As requested by @everule1
Quick info:
- |s| denotes the length of a string s
- I will use 0-indexing for strings, always
- A great article on this algorithm, from which I take my inspiration, is here
- Code is again in C++. An implementation warning: the
substr
function in C++ takes the starting position as the first argument, and the desired length as the second one. This is different from other languages, such as Java. - A “valid prefix/suffix length,” which I will use as shorthand, is a length such that the prefix of that length of a string is equal to the string’s suffix of that length
- I know you don’t have to initialize values in a
vector
to 0, but I do so for clarity - When a and b are strings, ab represents the concatenation of a and b, that is, a + b
This is a specific algorithm I’m going to talk about. So before I begin the explanation, let me describe what we’re actually trying to do here.
The motivation (pattern matching)
You have a text t and a pattern p, both strings, where ideally |p| < |t|. Your goal is to find all of the (possibly overlapping) occurrences of p in t. Example time: take p as abca
and t as abdabcabca
. Then p occurs twice in t: once beginning at index 3 and once at index 6. Specifically:
0 1 2 3 4 5 6 7 8 9 a b d a b c a b c a a b c a (index 3) a b c a (index 6)
Our intended complexity is O(|p| + |t|).
Prerequisites
None! Just sit back and enjoy the ride.
Prefix function
The crucial part of the algorithm is this cool array called the “prefix function.” I’ll get into why it’s so important later, but for now, let’s just figure out what it is and how to get the values for it. We’re going to compute this function for the pattern p.
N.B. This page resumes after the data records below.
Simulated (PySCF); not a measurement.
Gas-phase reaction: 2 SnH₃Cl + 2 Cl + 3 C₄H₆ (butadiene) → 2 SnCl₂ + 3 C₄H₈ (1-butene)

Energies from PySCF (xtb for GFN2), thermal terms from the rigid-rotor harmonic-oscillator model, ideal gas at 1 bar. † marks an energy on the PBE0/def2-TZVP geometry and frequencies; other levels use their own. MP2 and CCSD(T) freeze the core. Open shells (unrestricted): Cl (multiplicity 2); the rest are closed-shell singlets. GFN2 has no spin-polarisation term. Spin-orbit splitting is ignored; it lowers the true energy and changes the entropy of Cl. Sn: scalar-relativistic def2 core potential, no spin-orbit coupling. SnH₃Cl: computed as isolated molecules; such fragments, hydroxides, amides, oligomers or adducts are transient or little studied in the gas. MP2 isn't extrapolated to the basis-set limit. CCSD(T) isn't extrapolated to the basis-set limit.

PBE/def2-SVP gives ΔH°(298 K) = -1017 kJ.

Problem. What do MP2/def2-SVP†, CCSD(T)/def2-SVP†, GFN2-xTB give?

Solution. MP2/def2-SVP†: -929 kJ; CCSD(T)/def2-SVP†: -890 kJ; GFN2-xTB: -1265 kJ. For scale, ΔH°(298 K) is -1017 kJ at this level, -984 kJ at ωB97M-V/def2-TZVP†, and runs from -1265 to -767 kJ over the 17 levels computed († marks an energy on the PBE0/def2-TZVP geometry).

The prefix function, for a string s, is defined as the length of the longest proper prefix of s that is also a suffix of s. A proper (I’ll stop italicizing it now) prefix is any prefix of s that isn’t s itself, that is, any prefix of s. with length < |s|. Example time #2: let’s just actually compute this for the string s = abcabca
.
Length 0: not interesting.
Length 1: valid, the prefix a
is equal to the suffix a
Length 2: invalid, the prefix ab
is not equal to the suffix ca
Length 3: invalid, abc
is not equal to bca
Length 4: valid, abca
= abca
Length 5: invalid, abcab
\neq cabca
Length 6: invalid, abcabc
\neq bcabca
Length 7: invalid, because a proper prefix can’t be the whole string
So 4 is the longest length l in which the prefix of length l is equal to the suffix of length l. Great. So that seems naively O(n^2) (with n = |s|) because we have O(n) lengths to check, and O(n) time for each string comparison (yes, there are many test cases that can make the complexity actually O(n^2)). But wait, it’s worse. Because to make this work, we need to compute the prefix function for all prefixes of the pattern p. So that’s O(n^3), which is not great. Most string problems have lengths of 10^5! But we can do so much better.
Even before we start optimizing, let’s just get the notation out of the way. For some reason, they decided to use pi (\pi) as the symbol for the prefix function, which makes my life harder because I have to type it out (or copy/paste it) in math format each time. This means \pi[i] is the value of the prefix function for the substring s[0 \dots i] (remember, 0-indexing). It should be clear that \pi[0] = 0 because a string of length 1 has no proper prefixes.
Just to be absolutely clear, I’ll give one more example of the \pi-values for the string abcabca
(for all prefixes this time). The values of \pi are [0, 0, 0, 1, 2, 3, 4] for that string.
Naive algorithm - O(n^3)
We’ve basically already been over this. For all O(n) lengths from 1 to n, try all possible O(n) lengths for the prefix/suffix, with each comparison taking O(n) time.
Code (for understanding)
vector<int> compute_pi(string pat) {
int n = pat.length();
vector<int> pi(n);
for (int i = 0; i < n; i++) {
pi[i] = 0;
for (int j = 0; j < i; j++) { /* trying length j + 1 */
if (pat.substr(0, j + 1) == pat.substr(i - j, j + 1)) {
pi[i] = j + 1;
}
}
}
return pi;
}
This sucks. Let’s make some observations.
Improved algorithm - O(n^2)
The first observation we make is that \pi[i + 1] \leq \pi[i] + 1. This means that if we know \pi[i], the \pi-value for the string that’s longer by 1 is at most 1 greater than \pi[i] (why did I write that out, what am I doing).
Stop and think about what that means. At each step, either we increase the number of candidate lengths by 1, or we actually check some of those candidate lengths, but in doing so we remove them from being candidate lengths. What I mean is, let’s say \pi[i] = 573 for some i, and we want to find out i + 1 now. Let’s say we check 574, and it doesn’t work. So we check 573, 572, etc. until finally length 123 works. So we may have checked O(n) lengths this iteration, but now we have that many fewer lengths to check next time (in the example, the highest possible value we’d check next is 124). In total, that comes out to O(n) string comparisons in total (around 2n at worst). That means we’ve gotten it down to O(n^2)!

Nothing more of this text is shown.